Monday, May 31, 2010

Antebellum Trail - Athens GA

I LOVE the South. I have loved it since reading Gone With the Wind when I was an 8th grader. Luckily for me, I married a man who had a brother who fell in love with a girl from the South. My sister-in-law, Gayle, has taken me so many places over the years and she is such a "Southern Belle", such a true southern woman who is so proud to be a lifelong Georgia native, that my love for "what once was" has been enhanced by her love for it also. Our recent vacation started with the "Antebellum Trail", a four-day fest of the towns that Sherman FORGOT...so the plantations and mansions remain much as they were since the early 1800's.
The house at the top is the CHURCH-WADDEL-BRUMBY HOUSE, ca. 1820. It is considered to be the oldest house in Athens and was built for Alonzo Church, professor of mathematics at Franklin College, now the University of Georgia. This home is located in ATHENS, Ga., which is the start of the Antebellum Trail tour.

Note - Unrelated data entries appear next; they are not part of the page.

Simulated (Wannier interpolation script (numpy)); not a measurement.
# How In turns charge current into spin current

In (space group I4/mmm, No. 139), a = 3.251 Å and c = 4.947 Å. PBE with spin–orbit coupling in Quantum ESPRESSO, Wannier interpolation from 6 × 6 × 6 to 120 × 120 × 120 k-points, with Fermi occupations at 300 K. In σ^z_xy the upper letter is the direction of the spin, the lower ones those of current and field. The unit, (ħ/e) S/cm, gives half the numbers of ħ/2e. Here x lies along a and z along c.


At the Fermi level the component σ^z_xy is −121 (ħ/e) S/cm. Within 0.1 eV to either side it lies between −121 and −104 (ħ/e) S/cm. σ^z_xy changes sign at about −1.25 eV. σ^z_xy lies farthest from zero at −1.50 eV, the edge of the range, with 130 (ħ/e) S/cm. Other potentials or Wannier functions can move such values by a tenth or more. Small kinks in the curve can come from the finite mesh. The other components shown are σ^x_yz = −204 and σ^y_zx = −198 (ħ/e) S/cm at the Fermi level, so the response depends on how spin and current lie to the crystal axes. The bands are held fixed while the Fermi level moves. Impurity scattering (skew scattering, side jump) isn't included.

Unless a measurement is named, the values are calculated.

The DOUBLE-BARRELED CANNON was built in 1862. It is the world's only double-barreled cannon and was designed by Athens native John Gilleland. It was manufactured at the Athens Foundry and Machine Works. The imaginative inventor's theory was to load two cannonballs connected by a chain into the gun. The chain and cannonballs were intended to sweep evenly across the battlefield upon firing. In repeated testing, the balls traveled unpredictably, and the cannon was never used in battle.
Why do I love the South so much? Do we see monuments honoring Union soldiers who died in the "Great Conflict" right in the middle of the street? This ATHENS CONFEDERATE MONUMENT was built in 1871 and stands in the middle of Broad Street in Athens, on the same street as the Arch to the University of Georgia. It honors Athens and Clarke County soldiers who gave their lives in defense of the South during the Civil War.


This was on the sidewalk at the University of Georgia. It is Camillia blossoms in a circle with the leaves making a giant circle. It probably means nothing but I absolutely loved the symbolism of it. All I could think of was a young Southern gentleman leaving this as a calling card on the bricks outside of a woman he loved.